In another recent Scottish case, Anderson v Imrie and Another (2016), the eight-year-old pursuer’s (claimant) mother had arranged with the wife of a farmer for him to go to the farm to play with the farmer’s five-year-old son. The pursuer tried to get through a gate across a doorway to a stable, which was attached to the stable by a chain, or perhaps a rope, at the top right-hand corner. It was not connected in any way at the other end. The pursuer stood on one of the rails of the gate and reached up to detach or loosen the chain. As he did so, the gate toppled back crushing him beneath it. He struck his head against a concrete surface. The Scottish court found that it was right to hold that the pursuer was partly to blame for the accident. Although he was only eight years old at the time, he would have been aware that he should comply with the instructions given by the farmer’s wife not to enter this area. He would also have had sufficient understanding to realise that it was dangerous to climb onto and interfere with the heavy gate by detaching it from the barrier. He should be found 25% to blame for the accident.

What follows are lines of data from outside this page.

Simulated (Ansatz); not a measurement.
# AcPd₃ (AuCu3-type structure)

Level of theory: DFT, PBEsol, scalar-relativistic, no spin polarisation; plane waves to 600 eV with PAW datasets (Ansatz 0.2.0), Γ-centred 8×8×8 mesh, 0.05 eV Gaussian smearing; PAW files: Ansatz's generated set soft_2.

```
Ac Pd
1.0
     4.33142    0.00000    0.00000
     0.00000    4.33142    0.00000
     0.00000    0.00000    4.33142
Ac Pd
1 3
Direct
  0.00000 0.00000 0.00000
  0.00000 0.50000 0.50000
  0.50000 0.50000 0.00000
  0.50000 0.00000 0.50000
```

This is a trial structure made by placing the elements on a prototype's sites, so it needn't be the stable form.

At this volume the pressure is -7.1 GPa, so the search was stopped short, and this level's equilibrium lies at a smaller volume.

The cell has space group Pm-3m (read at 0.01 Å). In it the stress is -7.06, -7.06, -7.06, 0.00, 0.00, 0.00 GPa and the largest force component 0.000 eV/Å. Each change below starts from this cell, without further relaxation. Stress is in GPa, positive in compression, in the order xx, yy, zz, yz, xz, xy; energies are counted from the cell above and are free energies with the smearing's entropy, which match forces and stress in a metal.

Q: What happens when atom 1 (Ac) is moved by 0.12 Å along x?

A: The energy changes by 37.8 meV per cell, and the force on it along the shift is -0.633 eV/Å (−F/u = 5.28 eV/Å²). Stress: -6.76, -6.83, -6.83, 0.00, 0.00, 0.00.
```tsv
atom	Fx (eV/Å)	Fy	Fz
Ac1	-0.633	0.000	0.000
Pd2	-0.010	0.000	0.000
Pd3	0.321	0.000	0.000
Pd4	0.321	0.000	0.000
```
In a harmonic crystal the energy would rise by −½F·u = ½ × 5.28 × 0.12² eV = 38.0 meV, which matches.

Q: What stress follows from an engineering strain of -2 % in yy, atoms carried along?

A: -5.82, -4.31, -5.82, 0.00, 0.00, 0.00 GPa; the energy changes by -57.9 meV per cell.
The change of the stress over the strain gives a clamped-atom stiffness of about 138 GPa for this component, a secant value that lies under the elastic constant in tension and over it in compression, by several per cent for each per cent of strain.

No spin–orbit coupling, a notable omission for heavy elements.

In the Scottish case of C v City of Edinburgh Council (2018), the claimant was injured when a sign fell from the wall of a primary school and struck her on the head. She suffered a serious laceration and a frozen shoulder. She claimed compensation from the local education authority under the Occupiers’ Liability (Scotland) Act 1960. Her claim succeeded. The defendant had failed to take reasonable care for the safety of visitors to the school. If the sign had been inspected before the incident, defect would have been noted and the sign removed or secured. Screws holding the sign were rusted and the board was wet and water-damaged. Compensation of £45,752 was awarded.
In Cairns v Dundee City Council (2017), a Scottish court rejected a claim under the Occupiers’ Liability (Scotland) Act 1960 by a pedestrian who was injured when he slipped on black ice in a public car park. The incident occurred on a Saturday. DCC’s maintenance assistant worked on weekdays, but did not work on Saturday. He did not visit all of DCC’s car parks daily and he exercised experience and judgment as to whether gritting was necessary. The claimant argued that the absence of an ice detection and treatment regime was a breach of DCC’s duty. The Scottish court dismissed the claim. It ruled that the time at which the black ice formed was a matter of speculation and it could not be said whether it would have been gritted before the accident. The duty of care did not extend to erecting a warning sign.
In the recent case of McKevitt v National Trust for Scotland (2018), M was injured when she fell over a stone in the garden grounds of a National Trust for Scotland site. The stone was to the side of a path, parts of which were covered in lichen and moss. M was looking at a map when she fell. She argued that the stone was a danger for the purposes of the Occupiers’ Liability (Scotland) Act 1960. It was unusual and partly concealed. NTS knew about the state of the path and had failed to deal with the stone. She claimed compensation for her injuries. The claim was dismissed. The Scottish court ruled that the stone was not an obvious danger and NTS was not obliged to take precautions. M had not proved that NTS’ duty of reasonable care required it to do more than it had done. The risk of harm was not foreseeable. The standard of reasonable care did not require that steps be taken to guard against something which was a remote possibility.